Consultor Eletrônico

Extended alphabet / characters with Progress V6

EXTENDED CHARACTERS WITH PROGRESS VERSION 6
=======================================================

Progress v6 uses the IBM codepage 850 internally. This creates some
problems with all kinds of different implementations of extended
characters. When dealing with extended characters you have to
make sure that you know the character sets that the terminals
and printers are using. That information is needed for setting
up conversions. Iso8859-1 codepage is used as an example in
this text, but you can set up other codepages as well.

This document only describes how to deal with terminals and printers
that require a different codepage than ibm850. It does not contain
information about using a database with a different codepage than
ibm850 or different collation than the ones supplied with
"proutil -C language" parameter.

This document has been written to explain any mysteries surrounding
international characters and codepages. They are really just
integer bytes that represent a character. What makes this difficult
is that you will never know how a software package handles these
before you try it. To get the best results you should always
know what a printer queue or file transfer program does to these
characters. Some of them silently change the codepage and you can
spend hours trying to figure out why the printer prints funny
characters.

Terminals & terminal emulators
=======================================================

Most terminals can use the ISO 8859-1 (Latin-1) character set. Some
can do IBM codepage 850. When setting up the environment, it is
in almost every case easier to use iso8859-1, because it is adopted
as a standard in many Unix environments. If you cannot do 8-bit
characters, you must set up conversion from 7-bit national
characters but in many cases you will lose curly braces and
backslash/pipe characters because 7-bit extended chars are mapped
to these characters. In DEC terminals (And most VT??? emulators)
there is also a code page called "DEC Multinational" which is very
close to iso8859-1, and you can probably use this character set on the
terminal and set it up as iso8859-1 on the Prgress side.

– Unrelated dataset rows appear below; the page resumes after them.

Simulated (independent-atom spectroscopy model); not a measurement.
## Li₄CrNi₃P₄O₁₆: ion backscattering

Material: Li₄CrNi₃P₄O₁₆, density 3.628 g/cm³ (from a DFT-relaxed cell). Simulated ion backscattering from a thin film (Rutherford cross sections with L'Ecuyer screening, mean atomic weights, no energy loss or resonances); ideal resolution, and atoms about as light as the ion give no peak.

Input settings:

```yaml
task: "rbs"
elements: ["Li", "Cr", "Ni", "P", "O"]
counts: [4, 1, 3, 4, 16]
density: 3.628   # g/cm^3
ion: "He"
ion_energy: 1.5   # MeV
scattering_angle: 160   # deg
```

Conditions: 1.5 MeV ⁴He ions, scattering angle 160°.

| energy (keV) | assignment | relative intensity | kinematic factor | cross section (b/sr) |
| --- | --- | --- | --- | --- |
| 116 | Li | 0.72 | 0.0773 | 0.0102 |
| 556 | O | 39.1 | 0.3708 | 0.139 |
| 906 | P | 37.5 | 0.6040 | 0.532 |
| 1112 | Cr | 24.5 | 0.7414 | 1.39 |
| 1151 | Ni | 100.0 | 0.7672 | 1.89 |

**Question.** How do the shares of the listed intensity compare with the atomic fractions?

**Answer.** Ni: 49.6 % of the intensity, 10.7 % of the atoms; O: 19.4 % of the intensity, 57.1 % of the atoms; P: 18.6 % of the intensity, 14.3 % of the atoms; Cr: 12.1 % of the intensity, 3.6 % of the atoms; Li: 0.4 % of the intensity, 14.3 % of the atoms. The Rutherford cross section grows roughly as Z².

To determine the character set used in your particular terminal
do the following on a Unix box:

$ cat > umlauts

Type some extended characters like Aumlaut or Oumlaut, then press
Enter followed by CTRL-D. Then do a hex dump of the file:

$ od -x umlauts

You should see something like this:

0000000 d6d6 d6c4 c4c4 0a00
0000007

This file contains (In iso8859-1 charset) 3 Oumlauts and 3
Aumlauts. Compare the hex codes to the ones listed in a codepage
table to determine the character set. You can find a cp table for
ibm850 in v6 Programming Handbook chapter 2. For other codepages
you can try finding tables in printer or terminal manuals.

Protermcap
=======================================================

To use anything other than IBM codepage 850 with Progress v6 you must
set up translations in the Protermcap file. Chapter 2 of Programming
Handbook contains information on how to do this.

Basically, you must do a conversion table from your character set to
ibm850 which Progress uses internally. If you have determined that
your terminal uses iso8859-1 character set, do the following steps.

1) Create the translation table and add it to Protermcap

You should create a sequence of IN (And possibly OUT) definitions
in protermcap that define how to convert characters. The following
is an example of iso8859-1 conversion:

iso8859-1:latin-1:ISO 8859-1 character set: :IN(\304)=\216: :IN(\344)=\204: :IN(\326)=\231: :IN(\366)=\224: :IN(\334)=\232: :IN(\374)=\201:

This defines the conversion for Aumlaut, Oumlaut and Uumlaut.
The numbers are in octal and you must set up both upper and lower
case. Note that you don't have to specify any OUT mappings
unless you want to map 2 or more different characters to one
on output. You can then add this conversion table to definitions
for terminal type by adding ":tc=iso8859-1:" to the end of terminal
definitions in protermcap (Remember to add backslash to the
preceding line). Or you can use TERM=vt220/iso8859-1 to do the
conversion, but this may break some Unix shell commands (No such
terminal in termcap or terminfo).

2) Try the conversion

You can write a small program that uses readkey and displays the
ASCII code of the character. Here is an example:

repeat:
readkey.
disp asc(keyfunction(lastkey)).
end.

Now you should see ibm850 character codes displayed.

Database
=======================================================

If you have data in your database that is not in ibm850 code page
you should write a program that displays ASCII codes of the
characters in strings and figure out what is the character set.
Then you can either write a conversion program or dump the data,
run it through some filter program (Such as tr in Unix) and
reload it.

Printing and input/output files
=======================================================

At this point your terminals and db should be fine. Some important
points to remember.

When outputting to a file or printer, you can use the MAP option
of OUTPUT TO statement to specify the character set. Without
this option Progress uses the one you have set up for your terminal.
You can use the NO-MAP option to output (Or input) data without
any conversion (Then it should be in ibm850 codepage).

You can create as many translations as you like and refer to them in
your programs, so you should be able to handle different printers
and transfer files to other systems.

Suggested reading
=======================================================

Progress v6 Programming Handbook chapter 2

Any character set tables you are able to obtain (These are sometimes
quite handy and usually you can find them in printer manuals etc.)

Progress Software Technical Support Note # 15400